Sunday, April 23, 2017

pushing at perspectives in self-defense and other questionable Hills To Die On




I'm circling a hill. You know, the hills we die on. Wondering if it's a hill I really want to go charging up.

Most of the time, those are easy decisions for me. Not based on whether or not I will win the battle - based on instead, how important I feel the fight is. Feel being a key point of clarification because Hills to Die On are emotional/passion based battles and that means deep into monkey brain territory. That doesn't make it good or bad, it just clarifies the choice-point.

Anyway, there's this hill I have been circling around the base of off and on for the past several months. Every once in a while I charge up the hillside, don't get very far, and then hit a wall of not-worth-the-effort and head back down into the peaceful little valley below. Back to a neutral space that just acknowledges different mindsets and goes on about it's merry way.

The question really, is does it matter? 

Does it matter that there are a good chunk of people who teach martial/combat arts for the purpose of self-defense but don't really get what teaching self-defense means? There are layers and layers to the quandary but I'm only looking at one for the moment: women's self-defense instruction.

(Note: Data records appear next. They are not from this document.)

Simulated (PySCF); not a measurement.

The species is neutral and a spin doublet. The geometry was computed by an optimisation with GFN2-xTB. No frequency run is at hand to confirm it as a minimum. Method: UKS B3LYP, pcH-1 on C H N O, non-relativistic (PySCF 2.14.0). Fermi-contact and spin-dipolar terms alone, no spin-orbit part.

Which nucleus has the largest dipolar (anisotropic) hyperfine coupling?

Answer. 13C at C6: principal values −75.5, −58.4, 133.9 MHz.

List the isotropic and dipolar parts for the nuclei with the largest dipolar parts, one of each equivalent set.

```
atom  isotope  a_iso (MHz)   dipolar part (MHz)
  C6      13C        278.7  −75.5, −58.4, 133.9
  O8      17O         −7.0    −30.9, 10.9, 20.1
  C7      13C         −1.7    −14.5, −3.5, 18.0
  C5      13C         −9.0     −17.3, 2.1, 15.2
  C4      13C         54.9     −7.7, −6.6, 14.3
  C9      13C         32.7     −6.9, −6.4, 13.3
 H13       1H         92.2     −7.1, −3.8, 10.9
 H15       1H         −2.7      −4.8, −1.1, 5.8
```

It took me a long time to figure out this was a real problem. I thought everybody knew there was a difference between fighting and self-defense. I believed the difference was obvious and intuitively understood. Naiveté and a well-crafted set of blinders I willingly strapped to my awareness kept me complacently agreeable for a long time because it never occurred to me the difference wasn't intuitive. When people I respected and people far more skilled than I am talked about the need to teach women to be better fighters, I thought...well okay, they know better than I do, maybe I'm missing something.

It took a couple of years before the incongruence of our perspectives (theirs and mine) became obvious enough I couldn't justify them any more.  I started asking questions.

The people who use the word "fighter" when they talk about training women in self-defense. What do they mean with that word? Here's some of what I am finding out about how the SD/Fighter folks define what they mean:

train her through determination drills
train her to develop good technical skills
train her to develop a higher level of athleticism/fitness
train her to look convincing

Typing those first four, I could unpack each of them in a post of their own. Maybe I will. Later.

At first blush none of these are overtly bad ideas for self-defense. Mindset, physical skill, endurance, being able to move her body so she no longer looks like a good target... they all fall into a broader category of Fighter, which at the end of it, always includes that she must first and foremost have fantastic "fighting" skills. Hitting, kicking, sparring, managing multiple opponents effectively in two-minute drills, etc.

These are great skills. They just aren't about self-defense. These are combat art training goals.

I had a crystallizing moment about a year ago at an international training camp. One of the instructors at the camp was running through key distinctions in a session wrap up. "This is a fighting and self-defense system, in that order".  Yes. Yes it is. He reduced to a sentence something I couldn't articulate without a full paragraph.

It means that some systems, like Krav Maga for example, have applications to self-defense but are not, in and of themselves a self-defense training system. It's a fighting system first.

And fighting is different than self-defense. If I am developing a female fighter, those 2 minute sparring drills are great tools.

If I am working with women for self-defense, why would I ever want to introduce her to the idea she should a) let it get physical and b) purpose to stay in the fight for 2 minutes?

The goals are different. The goals can cross-pollinate and they can serve as supporting elements to one another, just not categorically. They are not fully interchangeable.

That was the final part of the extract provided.